Sunday, November 25, 2012

Wine Review: 2008 Javillier Aloxe-Corton

In the summer of 2010 Mrs. Gilbert and I had the pleasure of taking a trip to France.  Being huge lovers of Pinot Noir, one of the wine regions that we visited was Bourgogne, or Burgundy, as we Anglophiles call it.   We rented a vacation home right outside the town of Beaune, which is in the heart of, and is practically the capital of the Cote D'or.  This is a world-famous region for the production of Pinot Noir and Chardonnay, and the best and rarest wines from the vineyards there command stratospheric prices.   Rather than go into a long lecture about the winemaking history and methods of this region, I'll cut to the chase and tell you that we positively fell in love with the wines from this region of France, and in particular the wines from a little village called Aloxe-Corton. 

The Hill of Corton
 

It was to our great dismay however, that we found upon our return to the US that these wines are difficult to find, and when I can locate them, command healthy prices.  So it is a thing of slightly painful joy when I do come across them on the shelf.  But I shell out, and into the cellar they go, to await a special occasion to be drank.   Thanksgiving dinner was such an occasion, so I selected one of the three Aloxe-Cortons in my cellar, and the most mature, to be consumed with the feast Mrs. Gilbert so wonderfully prepared. 

I selected a 2008 produced by Patrick Javillier, a winemaker more known for his Mersaults than his reds, but who does release a few different Bourgognes Rouge.
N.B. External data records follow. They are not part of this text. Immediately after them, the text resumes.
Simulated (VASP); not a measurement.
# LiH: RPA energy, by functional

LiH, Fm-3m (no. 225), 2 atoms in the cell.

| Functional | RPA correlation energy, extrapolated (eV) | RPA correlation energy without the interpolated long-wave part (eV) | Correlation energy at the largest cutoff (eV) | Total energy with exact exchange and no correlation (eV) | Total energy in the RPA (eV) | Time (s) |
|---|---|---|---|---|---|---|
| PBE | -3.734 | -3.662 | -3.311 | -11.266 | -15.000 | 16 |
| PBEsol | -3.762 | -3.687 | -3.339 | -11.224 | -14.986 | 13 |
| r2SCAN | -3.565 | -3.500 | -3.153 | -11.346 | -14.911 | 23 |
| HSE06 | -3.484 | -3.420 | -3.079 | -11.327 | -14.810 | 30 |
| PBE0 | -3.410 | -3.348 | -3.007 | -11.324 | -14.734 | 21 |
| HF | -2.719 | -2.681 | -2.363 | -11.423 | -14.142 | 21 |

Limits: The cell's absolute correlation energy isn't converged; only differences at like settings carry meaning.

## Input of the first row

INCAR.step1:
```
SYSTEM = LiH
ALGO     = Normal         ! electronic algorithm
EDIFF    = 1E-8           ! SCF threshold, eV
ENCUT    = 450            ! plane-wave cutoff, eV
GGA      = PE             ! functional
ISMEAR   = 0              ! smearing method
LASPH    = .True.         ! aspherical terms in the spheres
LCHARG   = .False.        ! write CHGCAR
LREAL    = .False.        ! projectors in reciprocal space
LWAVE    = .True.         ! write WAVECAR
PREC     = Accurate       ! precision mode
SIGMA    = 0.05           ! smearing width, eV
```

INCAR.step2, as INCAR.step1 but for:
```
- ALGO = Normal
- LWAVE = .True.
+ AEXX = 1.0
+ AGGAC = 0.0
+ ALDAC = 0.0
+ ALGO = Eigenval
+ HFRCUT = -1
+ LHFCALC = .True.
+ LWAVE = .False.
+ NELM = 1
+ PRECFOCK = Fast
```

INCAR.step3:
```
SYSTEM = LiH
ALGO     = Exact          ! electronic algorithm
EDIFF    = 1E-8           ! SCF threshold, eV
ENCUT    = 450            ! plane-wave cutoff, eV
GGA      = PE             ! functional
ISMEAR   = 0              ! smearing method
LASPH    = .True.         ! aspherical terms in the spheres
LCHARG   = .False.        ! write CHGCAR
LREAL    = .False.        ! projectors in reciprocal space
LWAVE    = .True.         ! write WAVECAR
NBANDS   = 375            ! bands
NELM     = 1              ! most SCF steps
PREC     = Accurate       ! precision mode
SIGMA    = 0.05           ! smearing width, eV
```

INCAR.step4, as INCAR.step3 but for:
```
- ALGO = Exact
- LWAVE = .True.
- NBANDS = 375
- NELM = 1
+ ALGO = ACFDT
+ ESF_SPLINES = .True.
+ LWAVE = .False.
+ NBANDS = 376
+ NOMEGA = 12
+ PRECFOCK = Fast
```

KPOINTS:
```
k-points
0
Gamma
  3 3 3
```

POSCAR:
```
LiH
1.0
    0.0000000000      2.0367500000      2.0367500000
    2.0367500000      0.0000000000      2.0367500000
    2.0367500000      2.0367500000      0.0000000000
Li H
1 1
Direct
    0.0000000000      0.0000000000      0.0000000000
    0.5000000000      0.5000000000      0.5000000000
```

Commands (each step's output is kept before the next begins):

The first thing one notices is that the wine is very light in coloration, and pours a pale garnet in the glass, but has brilliant clarity.  A faint perfume of red fruit arises from the glass, along with notes of roasting nuts and earthy spice.  It has a light + body, but searing acidity.  Upon my first sip I wondered if I had blundered, and opened this far too young.  Pinot Noir is not generally something I think of as being suitable for extended aging, and figured that a 2008 would be ready.  I think this wine might have benefited from another two or three years in the bottle, to let the acids subdue and to let the other flavors come more to the forefront. 

As the wine opened more in the glass, the acidity did seem to mellow a bit, but flavors of cranberry and cold iron dominated, with a hint of toasted walnut tannin on the finish.  The wine was still very elegant, fantastic even, but lacked the finesse and balance that I had hoped for.  Definitely a soprano wine, and no tenors in the chorus to even things out. 

It went rather well with our meal; it complimented the citrus glazed duckling with its brightness, provided a foil to the creamy scalloped potatoes, and had a soul mate in the cranberry compote. 

 
I hope you enjoyed your Thanksgiving as well, and that you have had a nice breather before all the Holiday insanity REALLY gets underway.